Just before Christmas, within hours of Jacob Zuma being elected to lead
the African National Congress, defeating his bitter rival Thabo Mbeki, I
got a text message from a friend in South Africa. "Oh shit!" it read,
"there goes Africa . . ." Only three weeks later, as violence swept Kenya
after the disputed elections, most of the British press expressed the same
thought: how could this happen in peaceful Kenya? And if such chaos could
happen there, what did it say about the rest of the continent?
In truth,
Kenya's stability and prosperity have always been a facade. Its political
system has set a benchmark not only for financial corruption in Africa,
but also for the manipulation of tribal loyalties for political and
economic ends. Whether for reasons of gerrymandering, for the advancement
of allies or for economic benefit, political tribalism has been and is
used as a kind of modern-day "rotten boroughs" system.
Similarly, in South Africa, Zuma has aggressively played on his Zulu
identity and sense of Zulu marginalisation at the hands of a
Xhosa-dominated ANC leadership to deflect criticism of himself, most
shamefully as part of his defence in his trial on charges of raping the
daughter of a family friend. His argument in court, that he was fulfilling
the obligations of a Zulu man and patriarch by having sex with the young
woman, was hugely damaging to South Africa.
As many experienced writers on Africa, both on the continent and in the
west, have rightly argued, tribalism is by no means a uniquely African
trait. Patronage within groups based on language, culture or geography
exists, and is similarly used and abused all over the world for political
and economic ends: it just isn't described as tribalism. The difference is
that tribalism is an issue on which African countries and their leaders
are judged, and, as we have seen in Zimbabwe, Somalia, Sudan and Congo, it
can be used to shockingly violent effect.
Yet while South Africa and Kenya have grabbed the headlines in the past
four weeks, one other important African story has gone largely unnoticed.
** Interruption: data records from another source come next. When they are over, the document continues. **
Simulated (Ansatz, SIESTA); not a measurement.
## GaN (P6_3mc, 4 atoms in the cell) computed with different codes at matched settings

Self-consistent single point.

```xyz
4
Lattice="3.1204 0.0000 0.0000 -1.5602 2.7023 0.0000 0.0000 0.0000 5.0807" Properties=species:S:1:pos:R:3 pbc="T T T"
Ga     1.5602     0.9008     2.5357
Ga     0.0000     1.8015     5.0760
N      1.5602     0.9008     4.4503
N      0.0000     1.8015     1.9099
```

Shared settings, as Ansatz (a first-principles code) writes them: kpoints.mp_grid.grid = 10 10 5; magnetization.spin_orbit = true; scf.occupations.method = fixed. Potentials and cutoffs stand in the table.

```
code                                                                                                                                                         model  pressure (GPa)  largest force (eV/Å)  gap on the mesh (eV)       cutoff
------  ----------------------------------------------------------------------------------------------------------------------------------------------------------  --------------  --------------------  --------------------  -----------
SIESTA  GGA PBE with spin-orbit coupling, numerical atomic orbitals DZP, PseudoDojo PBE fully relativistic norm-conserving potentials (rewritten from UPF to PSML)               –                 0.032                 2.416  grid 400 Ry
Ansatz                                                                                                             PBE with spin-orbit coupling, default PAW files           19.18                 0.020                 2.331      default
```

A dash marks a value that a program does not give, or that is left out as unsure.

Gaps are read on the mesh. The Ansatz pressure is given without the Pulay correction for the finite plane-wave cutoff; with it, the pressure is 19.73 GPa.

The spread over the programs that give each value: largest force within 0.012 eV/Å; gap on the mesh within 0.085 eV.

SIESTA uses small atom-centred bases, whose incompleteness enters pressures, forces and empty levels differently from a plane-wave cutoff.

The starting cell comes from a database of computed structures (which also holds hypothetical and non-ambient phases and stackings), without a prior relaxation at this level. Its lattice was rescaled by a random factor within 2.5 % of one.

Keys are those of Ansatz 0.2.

It matters because it shows, yet again, that Africa is just too large, too
diverse and multifaceted, for the political narrative to be defined by one
issue. What makes the story even more fascinating is that it took place
thousands of miles from the continent, in a quiet and orderly courtroom in
The Hague.
I began my career in journalism at the Africa Service of the BBC. Just
before Christmas 1989, Charles Taylor called the Focus on Africa programme
from a satellite phone and declared to the world that he and his small
band of fighters had just invaded Liberia from Côte d'Ivoire. What
followed over the next decade was the most vicious and costly war, which
not only ruined Liberia, but literally bled into neighbouring Sierra
Leone. Taylor was at the heart of the conscious, bloody fragmentation of
these two countries.
Despite trying for years to avoid being taken to the War Crimes
Tribunal in The Hague, that is where he is this week. After a long delay,
Taylor's trial has begun.
One of the first testimonies in the case against him was his plundering
and use of so-called "conflict diamonds" as well as other natural
resources, which fuelled the wars in both Liberia and Sierra Leone. This
is a profoundly important issue for Africa: the lesson that leaders who
use tribalism, violence and the economic rape of their country will see
justice and be punished.
The west may see only the one step back that Africa has taken in Kenya
and South Africa, but, in Liberia, it has taken a step forward.